Colour Revolution At The Ashmolean

“The Victorian colour revolution made a radical impact on the lives of everyday people throughout Europe and beyond”

John Ruskin (1819–1900), Study of a Kingfisher, with dominant Reference to Colour, 1871, Ashmolean Museum, University of Oxford

Colour Revolution, the Ashmolean’s autumn exhibition, shows how developments in art, science and technology resulted in an explosion of colour that was embraced by artists, designers and regular people of the 19th century.

While the coal industry blackened Britain’s landscape, aniline, a by-product of coal-tar, introduced a rainbow of possibilities to Victorian wardrobes. On display you can find a purple dress, crinoline and shoes dyed with the first aniline colour, Mauvine; all retaining their shocking brilliance. As production increased, the price of dyes reduced, making bright colours available to the masses.

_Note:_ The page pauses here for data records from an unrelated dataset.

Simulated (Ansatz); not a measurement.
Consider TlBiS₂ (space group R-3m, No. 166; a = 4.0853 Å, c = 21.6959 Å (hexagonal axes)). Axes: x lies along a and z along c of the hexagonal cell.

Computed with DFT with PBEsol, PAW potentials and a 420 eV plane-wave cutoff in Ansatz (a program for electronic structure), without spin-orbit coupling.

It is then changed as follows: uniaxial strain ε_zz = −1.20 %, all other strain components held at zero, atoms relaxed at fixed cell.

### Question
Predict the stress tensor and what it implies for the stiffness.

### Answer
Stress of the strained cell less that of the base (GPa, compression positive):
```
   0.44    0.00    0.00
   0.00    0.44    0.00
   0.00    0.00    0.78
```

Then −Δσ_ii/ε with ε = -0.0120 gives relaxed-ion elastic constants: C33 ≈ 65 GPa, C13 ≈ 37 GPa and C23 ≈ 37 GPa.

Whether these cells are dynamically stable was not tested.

Folder of dyed woollen samples, The Berline Aniline Company, 19th century. History of Science Museum, University of Oxford

Although pigments had been manufactured for thousands of years, the term ‘synthetic’ is synonymous with the 19th century because of the scale and advances of chemical technology. It was an 18-year-old chemistry student, William Henry Perkin (1838-1907) who discovered Mauvine in 1856.This encouraged chemists across Europe to find more synthetic colours. In 1867 Perkin succeeded in making alizarin, the active colorant of madder root, a traditional vegetable dye for reds, pinks and browns. Soon new anilines were being used to print postage stamps, make inks, pigments, paints, to colour paper and even food.

Day dress, English, late-1860s, aniline dyed silk and glass beads, Manchest Art Gallery

Such scientific advances were celebrated in one of the most important cultural events of the 19th century, the International Exhibition of 1862. It brought together examples of British, colonial and scientific products under one roof and it was the first time that synthetic anilines were shown to an international audience. Two of the most fashionable aniline colours on display, vivid pinks - Magenta and Solferino – had been named after recent French victories over Austria in the 1859 Second Italian War of Independence.

The Ashmolean’s extraordinarily colourful Great Bookcase (1859–62) was the centrepiece of the Exhibition’s Medieval Court. Designed by the architect William Burges (1827–81), it was painted by thirteen promising young artists, including Edward Burne-Jones (1833–98) and Dante Gabriel Rossetti (1828-82). Despite their enthusiastic nostalgia, analyses show that Burges and the artists used contemporary materials including aniline green.

The Great Bookcase, 1859-62, designed by William Burges (1827-81), Ashmolean Museum, University of Oxford

Revivalist and Pre-Raphaelite artists were working in the context of rapid scientific progress and the popularisation of new scientific ideas by figures like Charles Darwin (1809-82). Darwin’s concept of natural selection and the use of colour in the animal kingdom led to particularly gruesome Victorian appetites for two of nature’s most beautiful animals, beetles and hummingbirds. Unlike the feathers of a peacock, whole bird and beetle bodies were incorporated into Victorian fashion and jewellery. Jeweller, Harry Emmanuel created coveted designs including a Hummingbird necklace (1865) made of seven decapitated emerald and ruby-topaz birds. Such was the hummingbird craze that during one week in 1888, 400,000 ‘skins’ were auctioned; the following week a mere 370,000. In 1884 the Portuguese ambassador to London presented Foreign Secretary Lord Granville with a piece of jewellery made of the bodies of 46 iridescent green South American weevils. Granville had these mounted on a tiara and necklace (1885) for his wife.

Lady Granville’s beetle parure and case, 1884–5. British Museum, London

Colourful fashion had a human cost too: in 1862 a factory girl making artificial flowers for women’s headdresses died from poisoning. She was said to have vomited green slime and had green tinged eyeballs. The killer was the main ingredient of the new green dye - arsenic.

Scandals such as this and the ever-growing use of colour in popular culture prompted discussions on colour theory and different colours’ moral qualities: John Ruskin (1819–1900) believed artists should stick to the God-given colours of nature but James Abbott McNeill Whistler (1834–1903) disagreed entirely and followed a philosophy of ‘colour for colour’s sake’. His extravagant use of colour was made easier by the invention of collapsible metal paint tubes.

Mr Matthew Winterbottom, Curator of Sculpture and Decorative Arts and Exhibition Curator, Ashmolean Museum, says: “The Victorian colour revolution made a radical impact on the lives of everyday people throughout Europe and beyond; and this is a chance to see some the 19th century’s most colourful and spectacular works of art, fashion and design.”